Life science instruction must include the inquiry knowledge and skills described in the inquiry section of the Science Core Curriculum. Instruction should be engaging and relevant and strong connections must be made to students’ lives.

Essential Concepts and/or Skills

  • Structures, characteristics, and adaptations of organisms that allow them to function and survive within their habitats.
  • How individual organisms are influenced by internal and external factors.
  • The relationships among living and non-living factors in terrestrial and aquatic ecosystems.

Animals depend on plants. Some animals eat plants for food. Other animals eat animals that eat the plants.

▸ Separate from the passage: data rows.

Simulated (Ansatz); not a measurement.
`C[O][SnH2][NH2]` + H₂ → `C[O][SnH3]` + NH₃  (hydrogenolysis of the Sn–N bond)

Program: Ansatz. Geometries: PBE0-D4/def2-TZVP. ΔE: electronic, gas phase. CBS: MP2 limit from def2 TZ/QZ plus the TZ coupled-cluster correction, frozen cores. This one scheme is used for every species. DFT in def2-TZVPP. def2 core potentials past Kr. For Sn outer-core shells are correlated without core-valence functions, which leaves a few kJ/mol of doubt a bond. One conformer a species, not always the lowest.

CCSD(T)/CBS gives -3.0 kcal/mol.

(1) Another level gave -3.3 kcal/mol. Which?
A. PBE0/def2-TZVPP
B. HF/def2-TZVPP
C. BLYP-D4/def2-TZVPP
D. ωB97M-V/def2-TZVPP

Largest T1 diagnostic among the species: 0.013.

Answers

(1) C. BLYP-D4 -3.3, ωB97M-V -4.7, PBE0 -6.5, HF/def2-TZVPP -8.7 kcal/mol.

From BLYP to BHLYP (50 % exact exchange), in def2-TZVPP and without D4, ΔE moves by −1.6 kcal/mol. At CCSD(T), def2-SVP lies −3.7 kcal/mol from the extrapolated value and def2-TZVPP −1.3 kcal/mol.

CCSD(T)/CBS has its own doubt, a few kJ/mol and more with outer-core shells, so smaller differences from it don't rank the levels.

An organism’s patterns of behavior are related to the nature of that organism’s environment, including the kinds and numbers of other organisms present, the availability of food and resources, and the physical characteristics of the environment. When the environment changes, some plants and animals survive and reproduce, others die or move to new locations.

All organisms cause changes in the environment in which they live. Some of these changes are detrimental to the organism or other organisms, whereas others are beneficial.

Chapter 12 of the Iowa Administrative Code states that science instruction shall include conservation of natural resources; and environmental awareness.

Humans change environments in ways that can be either beneficial or detrimental to themselves or other organisms.

The human organism has systems which interact with one another. These systems include circulatory, respiratory, digestive, musculoskeletal, etc.

See 21st Century Skills of the Iowa Core.

 

Physical Science

Physical science is the term for the study of non-living systems, and includes physics and chemistry. The foundations of physical science rest upon key concepts and theories, each of which explains and/or models a particular aspect of the behavior of nature.

Physics includes describing and measuring motion; the theory of gravity; energy, work, and power; energy forms; kinetic molecular theory; the principles of waves and sound; the principles of electricity, magnetism, and electromagnetism; and the principles, sources, and properties of light.

Chemistry is the science of matter. Its studies include atomic theory; water and its properties; chemical elements, chemical reactions, and energy transformations; nuclear chemistry; and organic chemistry. In all areas of physical science the focus is on the application of the knowledge to solve real life problems. It is the use of the conceptual knowledge and not simply the knowledge itself that should form the core of this discipline. Physical science instruction must include the inquiry knowledge and skills described in the inquiry section of the Science Core Curriculum. Instruction should be engaging and relevant and strong connections must be made to students' lives.

Essential Concepts and/or Skills

It may be necessary to use magnification to observe the component parts of some materials.

A substance has characteristic properties. A mixture of substances often can be separated into the original substances using one or more of the characteristic properties.

The properties of a substance can be measured using tools and technology.

When a new material (compound) is made by chemically combining two or more materials, it has properties that are different from the original materials. For that reason, many different materials can be made from a small number of basic materials.

Materials can exist in different states – solid, liquid and gas. Some common materials can be changed from one state to another by heating or cooling.

When something is broken into parts, the parts have the same total mass as the original item.

Sound is produced when vibrations from objects travel through a medium and are received. Sound can vary in volume. The pitch of a sound can be varied by changing the rate of vibration.

Light travels in a straight line until it strikes an object. Light can be reflected by a mirror, refracted by a lens, or absorbed by an object.

Electricity in circuits can produce light, heat, sound, and magnetic effects. Electricity can only flow through a closed circuit.

Magnets attract and repel each other and certain kinds of other materials.

Heat can be produced in many ways, such as burning, rubbing, or mixing one substance with another. Heat can move from one object to another by conduction.

The motion of an object can be described by its position, direction of motion, and speed. That motion can be measured and represented on a graph.

Changes in speed or direction of motion are caused by forces. The greater the force, the greater the change in motion. The more massive an object, the less effect a given force will have in changing its motion.